PHOTOS: RACHEL LANGE | The time: 7:30 on a Monday night. The place: a private residence in Chevy Chase. Not the usual circumstances for a rock concert, but that’s the point—Ken Stringfellow’s solo tour is prioritizing “non-venue spaces,” including many private concerts and “secret shows” like this one. The fine line between public and private is a fitting leitmotif for Ken’s return to Touched, originally released by Manifesto Records on the inauspicious date of September 11, 2001. His second solo album since the breakup of the Posies, Touched is appropriately personal, and a fitting soundtrack for the deep disillusionment of 2019.
The concert is surprisingly lighthearted, despite the melancholy musical fare. Hosted by ELO alumnus Parthenon Huxley and his wife Helle, the event has the delightfully laid-back vibe of a grown-up house party—there’s beer and wine chilling on the back porch, while a fleet of folding chairs give guests who have already taken their seats plenty to look at it, whether it’s the record collection on the bookshelf or the eclectic collage of pop and high art on the walls.
At the front of the room is Ken’s improvised stage rig, which features “a real piano” (as promised by the tour webpage) against the tastefully space-age backdrop of a dark window to the backyard which reflects both the mood lighting in the living room and the neon violet glow of the WiFi router. Ken cracks a joke about this unexpected special effect between tunes—a moment which epitomizes the appeal of a private concert. There might not be much room to move, but there’s plenty of room to breathe, and Ken uses that freedom to great effect.
In addition to an impressive musical CV which includes not only The Posies but more recently R.E.M. and Big Star, Stringfellow has a sense of humor and he isn’t afraid to use it. Nothing is off-limits, either, and throughout the set he riffs on everything from Millennial entitlement to an audience member’s ill-timed sneeze. (Okay, I confess: it was me.) His performance turns out to be two parts music, one part standup routine, and sometimes both at once.
Because the guestlist is short enough that the main attraction can see who’s not here yet (“They’re a big group and they tend to travel in packs,” he remarks) the shows gets off the ground not with Touched but with requests from the audience and a new composition Ken describes as “one from the mental health files.” Nobody’s heard the song before but nobody minds, already absorbed by Ken’s uncompromising vocals and the artfully mixed metaphors which give his lyrics their distinctive bittersweet flavor.

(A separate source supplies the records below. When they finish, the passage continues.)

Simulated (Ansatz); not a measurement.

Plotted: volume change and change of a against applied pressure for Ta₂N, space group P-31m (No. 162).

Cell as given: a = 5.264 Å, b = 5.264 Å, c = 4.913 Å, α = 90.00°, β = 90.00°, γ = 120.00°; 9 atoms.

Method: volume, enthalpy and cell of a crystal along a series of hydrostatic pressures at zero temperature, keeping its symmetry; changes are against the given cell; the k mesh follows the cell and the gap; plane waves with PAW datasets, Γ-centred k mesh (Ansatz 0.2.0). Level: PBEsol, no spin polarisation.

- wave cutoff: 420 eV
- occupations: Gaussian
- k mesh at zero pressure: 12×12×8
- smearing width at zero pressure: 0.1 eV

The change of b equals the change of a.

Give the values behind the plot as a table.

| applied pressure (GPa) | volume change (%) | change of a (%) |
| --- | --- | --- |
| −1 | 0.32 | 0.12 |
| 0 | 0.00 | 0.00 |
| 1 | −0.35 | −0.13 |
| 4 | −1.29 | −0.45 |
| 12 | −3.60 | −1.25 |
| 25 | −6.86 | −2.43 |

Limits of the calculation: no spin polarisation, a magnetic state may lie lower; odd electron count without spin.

When he does start on the Touched tracklist, it’s both fresh and fraught with nostalgia. Since the record’s original release everybody’s been through a lot, including Ken Stringfellow himself. He doesn’t delve into his personal life in too much detail, preferring to allude to “petty philosophical disputes” with former bandmates in politely imprecise terms, but the trials and tribulations of the last two decades emerge in the music.
Ken’s voice is rougher around the edges now than it is in Mitch Easter’s studio production, but that’s not a change for the worse—there’s real, raw feeling in these songs, maybe even more now than there was in 2001. “I can still go there,” he says of the emotion that inspired the music, but some of these tracks have undoubtedly taken on new meanings in the last eighteen years. “Sparrow,” for instance, “is about what connects us,” he says. Originally written in response to the divisive effects of religious prejudice, it might be more relevant now than ever before. “We’re divided enough already,” he says.
But he’s hardly preaching; Ken dons and doffs different personas as he changes instruments, deadly serious one moment and playfully aping Monty Python sketches the next. His musical moods are similarly varied, sometimes in the course of the same song; “Uniforms” stands out, the cheeky wordplay of each verse taking a turn towards the mournful with the chorus before erupting in a frenzied finale and the most ferocious la-la-las you ever did hear.
“I was pretty fuckin’ cynical when I wrote this record,” he admits, but that didn’t keep him from writing “The Lover’s Hymn,” a song about how “love is possible and necessary and worth fighting for, et cetera et cetera.” It’s a surprisingly optimistic note to finish on (along with the defiantly hopeful “Here’s to the Future”)—but the show isn’t quite over, of course.
Ken’s gracious host, affectionately known as “Hux,” joins him for an encore composed of seminal Big Star songs including “Thirteen” and “September Gurls.” It’s both a satisfying finale and a graceful segue into the rest of the evening. Though plenty of the guests take their leave after a few photos, hugs, and handshakes, some linger and before long everyone is gathered around the kitchen table, sipping wine and swapping war stories of life on the road and the music business writ large.
Like the gig itself, the impromptu afterparty is laid back and relaxed, but still there’s a feeling of having been invited to sit with the cool kids at lunch; Ken and Hux have tales to tell starring John Paul Jones and Catherine Deneuve and everybody in between. Nothing gets too crazy, but when the last guests eventually leave, they go in the glow of a good time had by all, certain that they’ve been part of something pretty special, or even—pun intended—Touched.